Nathan says Mandy, her character in The Puzzle, is a somewhat reluctant participant in the lifestyle cruise.
“Craig [her husband] has pitched it very well to her… and she kind of gets swept up in the idea. They’ve been married for 25 years so things, as he says, have gone off the boil so there is an attempt to rekindle romance and reawaken her sexuality but what she realises is that they are turned on by different things…
“Hilarity ensures from their mismatched wants and needs, and they meet another lovely couple who are also slightly mismatched in what they desire out of the cruise.”

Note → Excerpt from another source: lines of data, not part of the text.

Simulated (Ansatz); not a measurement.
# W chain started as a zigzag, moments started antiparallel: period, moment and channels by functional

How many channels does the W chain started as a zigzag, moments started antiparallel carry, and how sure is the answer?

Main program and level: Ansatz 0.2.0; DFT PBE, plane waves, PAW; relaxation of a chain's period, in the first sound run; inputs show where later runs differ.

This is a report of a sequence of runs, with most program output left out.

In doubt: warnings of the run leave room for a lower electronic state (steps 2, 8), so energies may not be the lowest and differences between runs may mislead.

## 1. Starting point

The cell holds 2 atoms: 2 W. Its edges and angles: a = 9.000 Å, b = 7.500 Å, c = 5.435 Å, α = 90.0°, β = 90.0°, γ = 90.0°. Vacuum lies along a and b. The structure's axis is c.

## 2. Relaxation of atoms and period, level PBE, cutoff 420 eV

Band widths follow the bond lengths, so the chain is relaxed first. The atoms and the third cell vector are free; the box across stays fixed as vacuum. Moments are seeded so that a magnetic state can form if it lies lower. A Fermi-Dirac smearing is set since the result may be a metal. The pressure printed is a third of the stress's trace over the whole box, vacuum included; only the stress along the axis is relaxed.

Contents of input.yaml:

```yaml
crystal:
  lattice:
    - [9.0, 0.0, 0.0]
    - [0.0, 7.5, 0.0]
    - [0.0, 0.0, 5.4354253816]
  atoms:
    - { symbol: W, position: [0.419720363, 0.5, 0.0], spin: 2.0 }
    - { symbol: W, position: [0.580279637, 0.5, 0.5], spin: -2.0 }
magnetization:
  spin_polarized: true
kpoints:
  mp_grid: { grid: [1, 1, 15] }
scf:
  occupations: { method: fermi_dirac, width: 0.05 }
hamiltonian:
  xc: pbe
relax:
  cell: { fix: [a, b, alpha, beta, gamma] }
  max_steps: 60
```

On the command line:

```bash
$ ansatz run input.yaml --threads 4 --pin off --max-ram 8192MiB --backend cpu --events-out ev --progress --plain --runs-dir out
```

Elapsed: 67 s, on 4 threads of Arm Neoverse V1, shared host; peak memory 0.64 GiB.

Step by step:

Then, she adds, there’s Erik Thomson’s character Drew… “he gets quite a rude awakening when his 27-year-old daughter [who she describes as ‘a breath of fresh air’] has to explain to him where he is and what’s actually going on behind the closed doors with the upside down pineapples!”.
State Theatre Company has describe The Puzzle as “The White Lotus meets Triangle of Sadness meets Don’s Party”.
In a nice touch of serendipity, the first play Nathan performed in as a student at NIDA was Don’s Party. She played the role of Kerry, who is flamboyant and open about her sexuality.
“It’s almost like Mandy is the 40-plus-year-old version of her who has kind of got a bit comfortable in her life… who has let the more adventurous side of herself slip away.”
Nathan, whose own current writing projects include a horror film penned with her husband and a book set in Adelaide based on her parents’ story, admires the way Williamson uses different characters and circumstances to examine “who we are and our weaknesses and our strengths”.
“What David does so well is hold up a mirror to middle-class foibles and what’s at the heart of it all – our insecurities as we hit middle age; the way we try to find excitement in our middle-class lives when everything on the surface is great… there are lots of questions,” she says of The Puzzle.
“Each character has a different relationship to sex and sexuality – and of course they’re quite opinionated!”
The Puzzle will play at the Dunstan Playhouse from September 20 until October 12.